Not usually mentioned in the same breadth as the other kind, episcopal jewellery over the centuries has not had much press coverage. They have been regarded as holy symbols, magic talismans and even as evidence of “effeminate” propensities.
In a mid-19th century article on ecclesiastical rings, the anonymous author cautioned its reader to “look on the hands of those whom you revere and take for your guides, the men who by reason of their womanly propensities attire themselves as women and sitting in the glory of emeralds, rubies and diamonds attract nothing more than envious glances”.
Whatever anti-Catholic cant, they provoked. They were an integral part of high church rituals and religious consecrations for centuries.

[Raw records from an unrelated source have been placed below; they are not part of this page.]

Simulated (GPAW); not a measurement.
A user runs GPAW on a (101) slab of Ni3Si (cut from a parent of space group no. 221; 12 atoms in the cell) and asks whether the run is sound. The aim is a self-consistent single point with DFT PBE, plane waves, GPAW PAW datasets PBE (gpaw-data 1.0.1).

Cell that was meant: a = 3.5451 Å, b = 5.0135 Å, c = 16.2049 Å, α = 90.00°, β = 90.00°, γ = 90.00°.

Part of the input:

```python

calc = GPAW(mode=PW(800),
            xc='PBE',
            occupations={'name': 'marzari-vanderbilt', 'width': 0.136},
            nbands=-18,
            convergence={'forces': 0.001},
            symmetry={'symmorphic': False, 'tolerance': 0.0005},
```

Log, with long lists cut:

The solemn enthronement of a Bishop, steeped in tradition essentials for oath-taking the book of the Gospel, ring, cross, and crozier which goes back to Anglo-Saxon times.
In the Sacramentary of 590, Pope Gregory stipulated that bishops should wear a ring on the third finger of the right hand to symbolise their spiritual authority. Many such rings have survived from the period with the Norman Conquest of 1066 and ending with the Reformation of Henry VIII.
Bishops then wielded tremendous political power, lived like royalty and were wont to adorn themselves with splendid sparkle and scant regard to public opinion. They have been pictured in their elevated ranks, with jewelled mitre, crozier and several rings – two on one finger.
The will of John de Sandale, Bishop of Winchester (died 1319) lists an astonishing inventory of 64 rings, two brooches and five loose sapphires. In his will, St. Hugh of Lincoln (died 1200), he asked that he should be interned with his consecration ring of “modest weight, yet of gold having a cheap gem of a pale sapphire”.
Most of the episcopal rings recovered are of this type, a few set with rubies, sapphires and amethysts. These stones were prized not only for their rarity and intrinsic value, but also for the “virtues” attributed to them.
According to one influential bishop of the 11th century, the sapphire was the “gem of gems” reputed to preserve the limbs from injury, cool the body and make the wearer beloved of God and Man. The ruby was supposed to withstand poison, plague and averted terrible dreams. Amethysts prevented drunkedness and gout, protected against treason, deceit and blindness. Belief in these talismans persisted well into the 17th century.
A chance discovery in 1940 of a hoard of jewellery from the banks of the River Thames brought to light a pontifical ring which reflects the art of the English goldsmith at its peak during the reign of Richard II. This collection is now at the Asmolean Museum in Oxford.
There was another more basic religious function for pontifical rings. As administrators of diocesan clergy and vast church properties, bishops had much business to transact. Seals essential for the signing of documents were set in signet rings worn on the thumb or index finger.
The earliest English episcopal cross comes from the Durham grave of St. Cuthbert, Bishop of Lindisfarne (died 607). It was set with garnets granulated with filigree gold – another example of early English gold craftsmanship.
Thomas Cranmer, architect supreme of the Reformation and as Archbishop of Canterbury, wore magnificent rings of sapphire, emerald, turquoise and diamond. With the rising tide of Protestanism in the 16th century, such ostentation was outlawed and fob seals worn on chains replaced signet rings.
Some 200 years later, the Anglican church turned its back on ornaments associated with the ritual and doctrine of the Roman Catholic faith. After 1833, vestments re-emerged though opposition was still fierce. It was not until Victorian times that the episcopal signet ring was revived fully. Two rings in particular have Roman Catholic provenances.
The present Bishop of Moray, Ross and Caithness wears a massive gold ring set with a lustrous garnet bequeathed to King George IV by the last Stuart monarch, Henry IX. The other was given by Pope Paul VI to Archbishop Michael Ramsey as a token of friendship at the end of their historic meeting in Rome in 1966. Set with rubies and emeralds, it was his ring as Archbishop of Milan. When Archbishop Ramsey died, his widow presented it to the See of Canterbury.
The modern bishop is usually identified by three things – a purple shirt, a pectoral cross and a simple ring usually with an amethyst.
No one knows for sure why the ring is an essential but the general hypothesis is the link of betrothal; in the bishop’s case, a declaration comes out of the monastic tradition with a celibate priesthood but hardly an analogy with so many married bishops today.